The government might prosecute taxpayers who have violated tax laws, whether knowingly or unknowingly. Nevertheless, such taxpayers can evade prosecution by reporting their previous tax violations to the IRS using the Voluntary Disclosure Program.
Although there is no guarantee that the Internal Revenue Service (IRS) will not refer a taxpayer to the Department of Justice for criminal prosecution, making a Voluntary Disclosure can help avoid it. The IRS has a longstanding policy of not referring for prosecution those who make a complete disclosure of their wrongdoing. Once taxpayers are accepted into the voluntary disclosure program, they must fully cooperate with the IRS while it reviews their case. This can make a significant difference in whether or not the taxpayer will be charged with criminal offenses for failing to comply.
For a free review of your tax case with our IRS Voluntary Disclosure Program lawyers, call McCormick Tax Law today at (888) 973-3503.
Understanding the IRS Voluntary Disclosure Program
IRS Criminal Investigation (CI) has a practice known as the Voluntary Disclosure Program. When deciding whether or not to recommend criminal prosecution, timely, accurate, and complete voluntary disclosures are taken into account by CI. To this end, our attorneys for the IRS Voluntary Disclosure Program can help you prepare documentation and your explanations to help avoid serious penalties. However, making a voluntary disclosure does not guarantee immunity from prosecution. Nevertheless, it might result in the recommendation not to prosecute.
Voluntary disclosure refers to the act of truthfully, promptly, and comprehensively disclosing your tax information to CI through the designated channels. It also entails collaborating with the IRS in determining your accurate tax liability and making sincere efforts to pay the full amount of tax, interest, and any relevant penalties you owe.

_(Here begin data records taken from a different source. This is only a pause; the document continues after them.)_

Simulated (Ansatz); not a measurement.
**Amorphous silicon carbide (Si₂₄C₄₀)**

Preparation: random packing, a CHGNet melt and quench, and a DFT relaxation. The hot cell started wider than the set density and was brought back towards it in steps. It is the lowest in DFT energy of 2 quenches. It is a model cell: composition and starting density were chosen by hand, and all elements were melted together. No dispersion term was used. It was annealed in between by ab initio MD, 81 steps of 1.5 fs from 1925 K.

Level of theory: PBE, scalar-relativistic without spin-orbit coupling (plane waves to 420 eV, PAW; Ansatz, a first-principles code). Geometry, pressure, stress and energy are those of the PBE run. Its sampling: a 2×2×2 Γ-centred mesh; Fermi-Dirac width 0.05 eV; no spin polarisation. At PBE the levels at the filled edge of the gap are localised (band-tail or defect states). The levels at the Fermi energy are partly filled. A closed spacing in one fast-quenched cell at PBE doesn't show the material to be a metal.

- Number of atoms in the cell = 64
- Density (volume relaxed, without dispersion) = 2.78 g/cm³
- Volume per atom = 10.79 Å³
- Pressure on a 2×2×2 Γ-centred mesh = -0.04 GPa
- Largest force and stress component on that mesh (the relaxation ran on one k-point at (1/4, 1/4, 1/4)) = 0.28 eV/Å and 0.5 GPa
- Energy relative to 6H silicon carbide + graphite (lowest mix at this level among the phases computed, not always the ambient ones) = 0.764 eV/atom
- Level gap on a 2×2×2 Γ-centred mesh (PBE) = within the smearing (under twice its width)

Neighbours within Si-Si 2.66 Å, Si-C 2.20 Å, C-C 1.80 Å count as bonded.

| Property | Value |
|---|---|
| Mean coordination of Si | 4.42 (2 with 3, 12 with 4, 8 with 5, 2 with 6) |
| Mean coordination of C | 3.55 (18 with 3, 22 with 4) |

To ensure timely disclosure, it is important that the IRS receive the necessary information before commencing a civil examination or criminal investigation. It is also important that the IRS receive the information directly from you and not from a third party such as an informant or another governmental agency. If the IRS receives information related to your noncompliance from a criminal enforcement action, such as a search warrant or grand jury subpoena, it is also considered timely disclosure.
When You Should Apply for the IRS Voluntary Disclosure Program
The voluntary self-disclosure process depends on the timing of the disclosure. In order for the disclosure to be considered voluntary, it must be made to the IRS before any imminent threat of disclosure or government investigation, as stated in the US Sentencing Guidelines. Additionally, the disclosure must be made before the criminal misconduct becomes publicly known or is otherwise discovered by the government.
If the misconduct was previously disclosed to the IRS or another regulatory authority, the disclosure to the IRS must be made within 15 days of the prior disclosure unless a valid reason can be shown for the delay. It is the responsibility of the applicant to demonstrate the timeliness of their disclosure.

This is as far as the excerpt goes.